Thursday, April 26, 2018

Former Winnipeg Jet praises current team — its the boost Winnipeg needs


It was in the minutes after the Winnipeg Jets had eliminated the Minnesota Wild in the first round of the Stanley Cup Playoffs when I came across Jets chairman Mark Chipman.

There was still bedlam in the stands, fans celebrating a victory that was a long time coming in Winnipeg, and, to a lesser extent, bedlam in the press box, as reporters rushed to do their post-game thing.

“It’s a start,” I casually said to Chipman, over the din of the crowd.

“Yeah,” he said. “It’s a start.”

The analogy may sound a little corny, but this moment, this series, feels a bit like a passage, of sorts. A coming of age. Like a person moving into adulthood.

This franchise didn’t even have a personality when Chipman adopted it down in Atlanta and brought it home, to hockey country.


It’s matured before our eyes, but not without suffering growing pains along the way: forgettable player signings, the hiring and firing of a head coach, one playoff appearance in the first six years.

Today, weighing in at 114 points on the NHL’s regular-season scale, right up there with the big boys, it’s ready to take its first man-steps, playoff beard and all.

“You do take certain steps as a franchise,” Jets GM Kevin Cheveldayoff told me, Friday. “And when you have a team like we have, you have potential to continue to get better. If we were a band of 36-year-olds, I don’t know how much better we would have gotten. This is the next step for us.”

Cheveldayoff was referring to the youth movement, the rebuilding, that caused some of those growing pains. Pain that forced the GM, the coach, even Chipman, to face some tough questions.

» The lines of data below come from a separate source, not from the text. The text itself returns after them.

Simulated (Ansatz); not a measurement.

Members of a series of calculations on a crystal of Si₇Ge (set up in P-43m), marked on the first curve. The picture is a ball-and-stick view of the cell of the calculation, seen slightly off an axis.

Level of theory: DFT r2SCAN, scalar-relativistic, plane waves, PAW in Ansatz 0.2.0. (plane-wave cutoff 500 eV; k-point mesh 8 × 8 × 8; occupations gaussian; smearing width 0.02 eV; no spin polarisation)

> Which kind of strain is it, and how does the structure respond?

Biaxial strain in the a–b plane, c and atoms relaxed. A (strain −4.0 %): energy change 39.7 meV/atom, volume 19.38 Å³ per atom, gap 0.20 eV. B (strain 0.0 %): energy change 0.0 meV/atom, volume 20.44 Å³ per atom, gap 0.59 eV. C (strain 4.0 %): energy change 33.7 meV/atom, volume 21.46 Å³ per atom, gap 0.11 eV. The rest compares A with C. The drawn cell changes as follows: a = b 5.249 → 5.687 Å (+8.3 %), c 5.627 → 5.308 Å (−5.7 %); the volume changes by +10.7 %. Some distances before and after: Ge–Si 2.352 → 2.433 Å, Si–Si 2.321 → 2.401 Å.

“It goes back to when we did make the playoffs,” Cheveldayoff continued, referencing that four-game flameout in 2015. “And the young guys we had then are drivers on our team, now. They’re players that got some experience. Our veteran players that have stuck with us had that experience, but (they) also see the growth of a Scheifele and a Trouba and a Lowry — and now see that next wave of young players that are contributing on a regular basis.”

Like Nikolaj Ehlers. Kyle Connor. Josh Morrissey. Connor Hellebuyck.

And, of course, Patrik Laine.

But still on the same track, most likely.

“In this game you make your own luck in a lot of respects,” Cheveldayoff said. “But you don’t win the lottery and say you didn’t get lucky. To win a championship, lots of things have to fall into place. You’ve got to get some key bounces along the way.”

Cheveldayoff was reluctant to try to quantify how far this franchise has come in the seven years since it was reborn.

“It’s difficult to quantify,” he said. “Because then you’re putting an absolute measurement on it.”
And this GM abhors absolutes.

Even-keel is his mantra. Whether withstanding those first two awful games of the season or all the injuries that came later – it’s steady as she goes.

“And then when the bell rings and 82 games are done, you look up and you see the results,” he said. “Certainly the results are good. It is the first time, I was just reading here this morning, that all eight (playoff) teams have over 100 points. It’s a competitive, competitive environment.”

Looking at the Jets, the individual picture is a perfect reflection of the big one.

The young talent has grown into men, in the NHL sense. Just like the franchise has grown up.

Time to show the rest of the world what it’s become.